The COP15 summit ended in disaster, scuttled by greed and the narrow self-interests of the world’s biggest polluters. The so-called “Copenhagen Accord” was pieced together by Mr. Obama between the U.S., China, India, Brazil, and South Africa. It was forced through by the summit chair, who according to the Associated Press; “gaveled in a compromise decision to ‘take note’ of the agreement, instead of formally approving it. Experts said that still meant the accord could go into effect.” Mr. Obama effectively kept the majority of dissenting nations out of the negotiations while to all intents and purposes forming the alliance of major polluters who would hammer out the pact.

Demonstrators furious over the sham "Copenhagen Accord" protest outside of the Bella Center as the COP15 summit ends. Photo AFP/Olivier Morin.

Demonstrators furious over the sham "Copenhagen Accord" protest outside of the Bella Center as the COP15 summit ends. Photo AFP/Olivier Morin.

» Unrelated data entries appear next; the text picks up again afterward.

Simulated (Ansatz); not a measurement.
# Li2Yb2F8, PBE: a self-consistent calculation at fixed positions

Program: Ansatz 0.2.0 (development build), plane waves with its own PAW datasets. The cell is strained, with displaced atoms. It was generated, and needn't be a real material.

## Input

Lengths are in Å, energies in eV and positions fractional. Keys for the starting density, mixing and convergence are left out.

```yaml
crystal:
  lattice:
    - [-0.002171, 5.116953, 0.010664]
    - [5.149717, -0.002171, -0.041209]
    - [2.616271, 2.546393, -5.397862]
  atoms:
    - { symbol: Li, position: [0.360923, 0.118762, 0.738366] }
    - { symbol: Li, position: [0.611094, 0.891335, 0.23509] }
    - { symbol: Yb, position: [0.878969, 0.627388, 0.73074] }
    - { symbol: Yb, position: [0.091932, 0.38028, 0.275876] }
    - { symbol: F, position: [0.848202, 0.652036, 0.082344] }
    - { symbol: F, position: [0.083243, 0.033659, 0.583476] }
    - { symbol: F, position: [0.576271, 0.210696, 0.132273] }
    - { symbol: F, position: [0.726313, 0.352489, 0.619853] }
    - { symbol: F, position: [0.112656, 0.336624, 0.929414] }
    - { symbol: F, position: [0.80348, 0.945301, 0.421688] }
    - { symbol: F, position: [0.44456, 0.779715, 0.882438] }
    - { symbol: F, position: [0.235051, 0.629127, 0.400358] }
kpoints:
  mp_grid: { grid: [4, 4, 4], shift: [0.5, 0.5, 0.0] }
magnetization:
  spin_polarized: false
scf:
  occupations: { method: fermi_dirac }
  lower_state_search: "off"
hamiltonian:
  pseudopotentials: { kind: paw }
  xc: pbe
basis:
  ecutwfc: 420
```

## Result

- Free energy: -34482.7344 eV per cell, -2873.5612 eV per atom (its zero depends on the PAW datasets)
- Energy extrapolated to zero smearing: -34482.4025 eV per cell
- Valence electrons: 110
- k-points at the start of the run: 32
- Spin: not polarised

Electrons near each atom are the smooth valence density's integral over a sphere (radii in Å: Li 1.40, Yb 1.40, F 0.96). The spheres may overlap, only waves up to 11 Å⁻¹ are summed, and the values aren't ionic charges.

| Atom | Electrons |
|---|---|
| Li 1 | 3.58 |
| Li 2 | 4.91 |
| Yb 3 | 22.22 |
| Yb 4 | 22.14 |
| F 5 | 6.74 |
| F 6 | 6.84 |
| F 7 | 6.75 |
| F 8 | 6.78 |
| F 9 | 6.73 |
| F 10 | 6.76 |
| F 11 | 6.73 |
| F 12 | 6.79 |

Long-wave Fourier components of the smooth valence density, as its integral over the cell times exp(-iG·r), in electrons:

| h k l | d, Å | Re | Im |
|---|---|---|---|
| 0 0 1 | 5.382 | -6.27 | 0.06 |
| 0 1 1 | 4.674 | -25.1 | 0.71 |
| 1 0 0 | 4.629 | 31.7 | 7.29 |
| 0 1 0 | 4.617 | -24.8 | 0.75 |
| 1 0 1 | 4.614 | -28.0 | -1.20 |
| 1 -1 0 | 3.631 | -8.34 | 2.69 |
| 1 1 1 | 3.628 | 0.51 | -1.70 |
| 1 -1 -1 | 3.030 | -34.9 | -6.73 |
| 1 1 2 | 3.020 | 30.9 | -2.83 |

Mr. Obama called the final 12-paragraph Copenhagen Accord document an “unprecedented breakthrough” and a “meaningful agreement.” What a laughable statement!

The accord makes no mention of a target date for the creation of a legally binding climate treaty, it provides no target dates for reducing greenhouse gas emissions, and it provides no verification or enforcement mechanisms. In short it is a toothless and unenforceable document.

The Executive Director of Greenpeace International, Kumi Naidoo, said the accord included so many loopholes that “you could fly an airplane through it - Airforce One, for example.”

Artists and designers played a significant role during the COP15 summit, and they will continue to do so in its aftermath. There is unquestionably much work ahead, and the creative community has an important part to play, not just in keeping the issue of climate change before the public, but in arousing the consciousness of the people and spurring them to constructive action.